Ingredients
Equipment
Method
Quinoa Salad
- Cook quinoa according to package directions, then let it cool completely.
- In a large bowl, combine the cooled quinoa with diced cucumber, halved cherry tomatoes, finely chopped red onion, and fresh mint.
- Whisk together lemon juice, olive oil, salt, and pepper, then pour it over the salad and toss to combine.
Corn and Black Bean Salad
- In a medium bowl, mix cooked corn, rinsed black beans, diced red bell pepper, minced jalapeño, and fresh cilantro.
- In a separate small bowl, whisk lime juice, olive oil, and cumin, then pour over the corn and black bean mixture.

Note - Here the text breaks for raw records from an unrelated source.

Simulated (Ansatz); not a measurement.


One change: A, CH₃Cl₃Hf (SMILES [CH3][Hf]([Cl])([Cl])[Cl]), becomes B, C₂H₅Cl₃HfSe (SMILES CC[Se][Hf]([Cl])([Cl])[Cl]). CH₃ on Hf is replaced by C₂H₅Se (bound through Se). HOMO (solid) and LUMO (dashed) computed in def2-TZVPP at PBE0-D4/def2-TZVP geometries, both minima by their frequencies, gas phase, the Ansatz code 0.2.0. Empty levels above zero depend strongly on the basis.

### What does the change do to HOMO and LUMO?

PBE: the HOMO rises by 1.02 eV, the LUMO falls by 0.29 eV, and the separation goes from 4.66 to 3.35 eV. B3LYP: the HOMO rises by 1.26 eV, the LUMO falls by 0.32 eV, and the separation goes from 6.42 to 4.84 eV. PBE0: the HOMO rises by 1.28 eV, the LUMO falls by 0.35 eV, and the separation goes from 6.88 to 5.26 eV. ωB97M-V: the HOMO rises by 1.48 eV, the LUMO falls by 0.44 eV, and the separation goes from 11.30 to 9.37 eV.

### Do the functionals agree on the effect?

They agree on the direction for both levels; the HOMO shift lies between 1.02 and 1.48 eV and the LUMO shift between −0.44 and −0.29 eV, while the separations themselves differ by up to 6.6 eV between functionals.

- Add salt to taste and stir everything together.
Watermelon & Feta Salad
- Gently combine cubed watermelon, crumbled feta cheese, thinly sliced red onion, and chopped fresh basil in a serving bowl.
- Drizzle with balsamic glaze just before serving.
Notes
For best flavor, prepare the quinoa salad and corn and black bean salad at least 30 minutes in advance to allow flavors to meld. The watermelon salad is best served fresh. Adjust spice levels of jalapeño to your preference. These recipes are easily scalable for larger gatherings. You can substitute ingredients based on availability; for instance, bell peppers come in different colors and flavors.